Sunday, January 06, 2008

Letter from Utah (Still in the Works.)

I'm still working on my 'Letter from Utah.' Turns out, it's really difficult. One can only write how beautiful the formations are over and over, before nothing means anything anymore. I'll keep working on it, and post it here when it's done. For now, here's the opening:
My anxiety was focused on whether I had the correct equipment. I become obsessed with specialized gear, reading website reviews, and browsing hiker’s message boards looking for answers, advice, warnings. What kind of shoes? “Light hiking, or just for wear?” asks the salesman. “As for clothes,” he continues, “get layers with good wicking properties.” A list of items tumbles out of his mouth, and I listen, try things on, and come away with nothing. Should I get pants that could zip off into shorts? Will there be hotel rooms? Will everything covered in snow? “Oh,” someone says, “start thinking about getting a vehicle that can take the mountains.”

My boyfriend and I are headed to Utah for a week, to hike, drive, see the earth. A friend emails to ask why. “I need to see the horizon all around me,” I write.

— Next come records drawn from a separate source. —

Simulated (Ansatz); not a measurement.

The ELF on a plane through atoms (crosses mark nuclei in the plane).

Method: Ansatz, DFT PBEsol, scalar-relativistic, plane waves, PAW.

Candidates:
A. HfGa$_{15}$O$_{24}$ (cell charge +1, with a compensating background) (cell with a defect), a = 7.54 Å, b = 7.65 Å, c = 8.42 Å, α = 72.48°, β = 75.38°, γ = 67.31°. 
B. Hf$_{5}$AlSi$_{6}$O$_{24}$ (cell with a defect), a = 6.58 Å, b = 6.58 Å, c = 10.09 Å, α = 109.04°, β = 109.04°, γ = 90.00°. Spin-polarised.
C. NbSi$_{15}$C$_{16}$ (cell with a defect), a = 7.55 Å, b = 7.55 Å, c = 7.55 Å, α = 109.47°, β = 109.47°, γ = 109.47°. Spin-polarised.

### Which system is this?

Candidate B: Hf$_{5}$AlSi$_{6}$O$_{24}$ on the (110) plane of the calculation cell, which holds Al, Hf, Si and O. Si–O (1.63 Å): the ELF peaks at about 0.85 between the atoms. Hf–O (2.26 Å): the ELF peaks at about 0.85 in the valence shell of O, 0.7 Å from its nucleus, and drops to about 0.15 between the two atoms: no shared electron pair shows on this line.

The man sitting next to me on the plane pulls the Sky Magazine from the seat pocket and begins the crossword. “Group effort, guys,” he says. He passes the crinkled pages across the seats. “Group effort,” he repeats. I want him to go away. “Hiking? For a week?” He takes in the information, then says to Kip: “You must not be married. Your wife certainly wouldn’t let you go hiking for a week with your buddy.” I wonder if this is the sort of reaction get all over Utah. Will people recognize us as lovers? I avoid all questions about what I do for a living. Kip, ever kind, ever even, has to talk briefly about children’s toys and television programming. “I build houses,” says Brain-Dead. “I take houses that have been converted into multi-family two-bedrooms and convert them back into single family townhomes. You know, luxury living.” New York City is facing a catastrophic affordable housing crisis, and here is this guy, who doesn’t even live in New York—he lives with his family in California and commutes back and forth—housing rich people on the Upper East Side. He keeps talking. I thumb through the seat pocket, to make sure there’s a barf bag.